In configurations where IBM® Content Integrator is geographically remote from native repository sources, the URL addressability example can be used to reduce the latency cost to retrieve content items. The URL addressability example is in the examples folder.
All items that are addressable through Content Integrator, such as content, folders, work items, and queues, have a Universal Resource Name (URN) as a unique identifier. That identifier can be used at any time to retrieve the item through a Representational State Transfer (REST) Web service called URL addressability.
From a content integration server URN, a simple URL can be constructed to retrieve any item through a standard HTTP request to the content integration server if the user or application has sufficient security rights to the underlying content.
Both the native binary content and XML representations of the item and its metadata can be retrieved. In the XML representation, other repository items are referenced by their URL by using XLink.

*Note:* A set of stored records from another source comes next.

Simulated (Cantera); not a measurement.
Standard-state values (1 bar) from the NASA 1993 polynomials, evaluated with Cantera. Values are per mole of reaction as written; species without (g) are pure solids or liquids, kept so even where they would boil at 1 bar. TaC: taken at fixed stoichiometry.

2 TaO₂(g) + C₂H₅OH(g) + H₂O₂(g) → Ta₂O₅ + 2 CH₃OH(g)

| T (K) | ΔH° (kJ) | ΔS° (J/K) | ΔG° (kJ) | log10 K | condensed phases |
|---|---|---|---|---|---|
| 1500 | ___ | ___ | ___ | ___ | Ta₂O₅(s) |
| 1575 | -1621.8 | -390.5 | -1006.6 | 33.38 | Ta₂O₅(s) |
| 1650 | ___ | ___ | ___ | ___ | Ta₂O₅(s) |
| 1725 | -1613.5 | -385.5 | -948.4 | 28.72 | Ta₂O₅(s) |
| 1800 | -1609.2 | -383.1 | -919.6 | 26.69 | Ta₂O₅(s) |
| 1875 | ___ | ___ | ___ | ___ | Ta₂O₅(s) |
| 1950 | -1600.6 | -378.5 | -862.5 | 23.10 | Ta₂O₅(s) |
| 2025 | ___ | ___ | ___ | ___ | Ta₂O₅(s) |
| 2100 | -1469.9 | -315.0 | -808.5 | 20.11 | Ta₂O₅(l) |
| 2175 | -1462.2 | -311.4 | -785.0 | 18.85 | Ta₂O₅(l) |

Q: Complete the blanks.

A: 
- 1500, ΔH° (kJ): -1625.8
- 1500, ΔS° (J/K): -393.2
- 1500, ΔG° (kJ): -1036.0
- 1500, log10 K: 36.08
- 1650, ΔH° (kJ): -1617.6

Very simple and loosely coupled integrations can be created between content integration server and other applications by using the REST architecture. From a repository item handle as an API object or from a URN to any repository item that Content Integrator can access, the corresponding URL can be constructed. URL addressability then gives users and application developers a mechanism to dereference the URL at any point by making a simple HTTP request to Content Integrator. The REST architecture allows the creation of integrations that do not involve the Integration API, including the use of URL in a hyperlink tag in HTML, sending the URL in e-mail, or storing and using the URL in any other application that can handle URLs or HTML.
Native content that is retrieved through URL addressability is brokered over the network by access services and is not retrieved directly from the connector or the repository by the browser. Direct HTTP access to native content is provided by HTTP access.